Two individuals from Microsoft joined the World Wide Web Consortium (W3C) Web Services Choreography (WS-Choreography) working group on Thursday, the day of the group’s inaugural meeting.

A W3C spokesperson said Microsoft’s request to join the working group was received first thing Thursday morning. In a statement, Microsoft’s first on web services choreography in months, the company said its employees attended the meeting to better understand the group’s scope.

Microsoft’s eleventh-hour decision to participate follows last year’s publication of Business Execution Programming Language for Web Services (BPEL4WS), also for choreography of web services, developed with IBM and BEA Systems Inc.

The W3C had expressed interest in including BPEL4WS in WS-Choreography. However, the W3C’s working group, created in January, was forced to proceed without BPEL4WS after Microsoft failed to make intellectual property (IP) contained in the proposed specification available on a Royalty Free (RF) basis. IBM and BEA said separately they supported making BPEL4WS available on an RF basis.

The working group has, meanwhile, adopted the existing Web Services Choreography Interface (WSCI) from Sun Microsystems Inc, SAP AG and others, along with Web Services Architecture.

WS-Choreography chairman Martin Chapman, and Oracle Corp’s director of web services standards Jeff Mischkinsky told ComputerWire that both IBM and Microsoft had been invited to participate prior to Thursday’s meeting. IBM declined to participate, though, while Microsoft failed to respond, Chapman and Mischkinsky said. BPEL4WS co-author BEA, meanwhile, is already a working group member.

At time of going to press, IBM was unable to confirm whether it had received such a request or say whether it would join the WS-Choreography effort now Microsoft is participating.

The W3C believes input from Microsoft has increased the chances of WS-Choreography’s survival and industry up-take. Concern was growing that vendors would back rival specifications, fragmenting the market until one side won at the customers’ expense.

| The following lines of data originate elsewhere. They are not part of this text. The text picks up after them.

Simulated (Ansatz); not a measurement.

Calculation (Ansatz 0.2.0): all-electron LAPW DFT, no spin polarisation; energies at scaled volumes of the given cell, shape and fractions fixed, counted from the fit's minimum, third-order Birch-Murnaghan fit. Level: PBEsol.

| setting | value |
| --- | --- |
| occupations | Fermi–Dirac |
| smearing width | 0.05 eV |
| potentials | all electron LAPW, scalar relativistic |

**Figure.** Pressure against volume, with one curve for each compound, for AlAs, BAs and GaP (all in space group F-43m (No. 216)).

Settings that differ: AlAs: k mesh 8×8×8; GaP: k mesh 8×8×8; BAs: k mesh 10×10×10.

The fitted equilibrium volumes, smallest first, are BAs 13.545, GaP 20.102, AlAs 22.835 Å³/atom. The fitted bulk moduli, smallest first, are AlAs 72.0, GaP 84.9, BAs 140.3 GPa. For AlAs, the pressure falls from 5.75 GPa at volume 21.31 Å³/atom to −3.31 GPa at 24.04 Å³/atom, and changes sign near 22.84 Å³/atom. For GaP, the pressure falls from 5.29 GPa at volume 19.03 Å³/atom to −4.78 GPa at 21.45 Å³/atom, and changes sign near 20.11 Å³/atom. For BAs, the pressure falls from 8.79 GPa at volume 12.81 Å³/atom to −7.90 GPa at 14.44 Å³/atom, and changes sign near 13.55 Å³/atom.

It’s always good to have implementers at the table. The best way to ensure they adopt what they do is to be involved in what you do, the spokesperson said.

However, Microsoft would not say whether its participation in WS-Choreography spelt the end of BPEL4WS. Microsoft will continue to stay actively involved on several different fronts, the company said.

The W3C spokesperson added any participation from IBM would also help develop WS-Choreography. The more skills and more competence the better. We would love to see IBM participate, she said.